Kentish Town City Farm operates from a four-acre site, surrounded by densely crowded estates and bordering two of the most disadvantaged council wards in England. Its extensive land holding includes animal pasture areas, community gardens, a wildlife pond and a riding arena. Among the animals its staff and volunteers care for are donkeys, pigs, a cow, horses, goats and ducks.
Rachel Schwarz, director at Kentish Town City Farm, said: “City Farms provide unique opportunities for disadvantaged people in some of the poorest inner-city areas in the UK to take part in healthy and educational activities. We support people within these communities to help each other, increasing their self-confidence and resilience.”
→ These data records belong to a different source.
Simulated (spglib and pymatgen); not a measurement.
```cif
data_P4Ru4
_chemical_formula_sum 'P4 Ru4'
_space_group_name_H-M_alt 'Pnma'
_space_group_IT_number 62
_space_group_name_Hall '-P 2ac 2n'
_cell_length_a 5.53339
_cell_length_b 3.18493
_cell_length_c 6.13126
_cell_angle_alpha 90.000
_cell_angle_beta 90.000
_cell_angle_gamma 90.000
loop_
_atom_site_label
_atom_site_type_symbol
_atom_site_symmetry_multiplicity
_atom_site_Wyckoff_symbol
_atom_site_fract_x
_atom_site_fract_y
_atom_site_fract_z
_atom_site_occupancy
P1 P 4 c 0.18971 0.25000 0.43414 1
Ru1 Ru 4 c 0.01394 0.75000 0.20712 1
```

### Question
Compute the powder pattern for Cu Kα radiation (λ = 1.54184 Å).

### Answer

The City Farm provides educational programmes to local schools, work experience opportunities for young people, riding sessions for people with special needs, and farm-related activities for local children and families. Its work is supported by the London Borough of Camden and the City of London Corporation’s charity City Bridge Trust, as well as donations from the local community. Volunteers from the area support the charity’s staff with the day-to-day running of the farm, including helping to care for the farm’s animals and running horticultural, agricultural and community projects for their fellow residents and visitors to enjoy.
The buildings that the farm’s office team works from are rented from the borough council, whilst its landholding is leased from The Arch Company. Thanks to the help that both landlords offer, the farm is able to operate an open access policy. It doesn’t charge a gate fee, so the activities it offers are fully accessible and inclusive for all local people, young or old. In addition to its educational programmes and community activities, the team at the City Farm also helped found Social Farms & Gardens, a UK-wide charity that supports communities to farm, garden and grow their own sustainable produce together.